So where to from here? Well, those airstrikes the public have been scared into supporting, which already numbering the hundreds, will reportedly expand fast – not only in Iraq but into Syri. The White House even has shiny new euphemism for such military attacks, as the Wall Street Journal reported: “Mr. Obama could green-light the new ‘sovereignty strikes’ in his address on Wednesday.” George Orwell would be proud.

And the president is said to favor a multi-pronged approach that also relies on our “partners” – like the repressive Saudi Arabia – to train and arm the “moderate” Syrian resistance army that is fighting both Syrian President Bashar al-Assad and Isis in Syria. (Yes, that’s the same Saudi Arabia which, as the Daily Beast’s Josh Rogin reported, have been accused of funding and supporting Isis, and the same Saudi Arabia that beheaded 19 people in just the first half of August, including eight for non-violent offenses.)

It’s also strange that we are unquestionably calling the Free Syrian Army (FSA) the “moderate” opposition and putting our faith in their abilities, despite many actual experts claiming they’re far from moderate and far from a cohesive army. As George Washington University’s Marc Lynch wrote in the Washington Post recently, “The FSA was always more fiction than reality, with a structure on paper masking the reality of highly localized and fragmented fighting groups on the ground.” The New York Times reported two weeks ago that FSA has a penchant for beheading its enemy captives as well, and now the family of Steven Sotloff, the courageous journalist who was barbarically beheaded by Isis, says that someone from the “moderate” opposition sold their son to Isis before he was killed.

The only red line when it comes to Isis, or at least the red line claimed by Secretary of State John Kerry, seems to be no ground troops. Of course, there are already ground troops in Iraq, fighting alongside the Kurds – we just call them “advisors”, which is another innocuous euphemism for special forces. And as Glenn Greenwald writes, it’s inevitabley only a matter of time until there will be a clamoring from the chattering class for that, too.
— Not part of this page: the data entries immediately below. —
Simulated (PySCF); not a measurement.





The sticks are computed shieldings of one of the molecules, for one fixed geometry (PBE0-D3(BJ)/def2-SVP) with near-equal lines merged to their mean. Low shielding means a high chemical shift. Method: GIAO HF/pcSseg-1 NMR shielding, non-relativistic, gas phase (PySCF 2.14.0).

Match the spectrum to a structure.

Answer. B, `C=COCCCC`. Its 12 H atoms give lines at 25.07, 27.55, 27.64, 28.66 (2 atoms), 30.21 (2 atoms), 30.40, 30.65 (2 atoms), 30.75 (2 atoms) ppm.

So how, exactly, will the administration accomplish “destroying” Isis, when no amount of bombs and soldiers have been able to destroy al-Qaida or the Taliban in nearly 13 years of fighting? The administration openly admits it has no idea how long it will take, only that it won’t be quick. “It may take a year, it may take two years, it may take three years,” John Kerry said.

He didn’t add, “it might take another 13”, but he might as well have.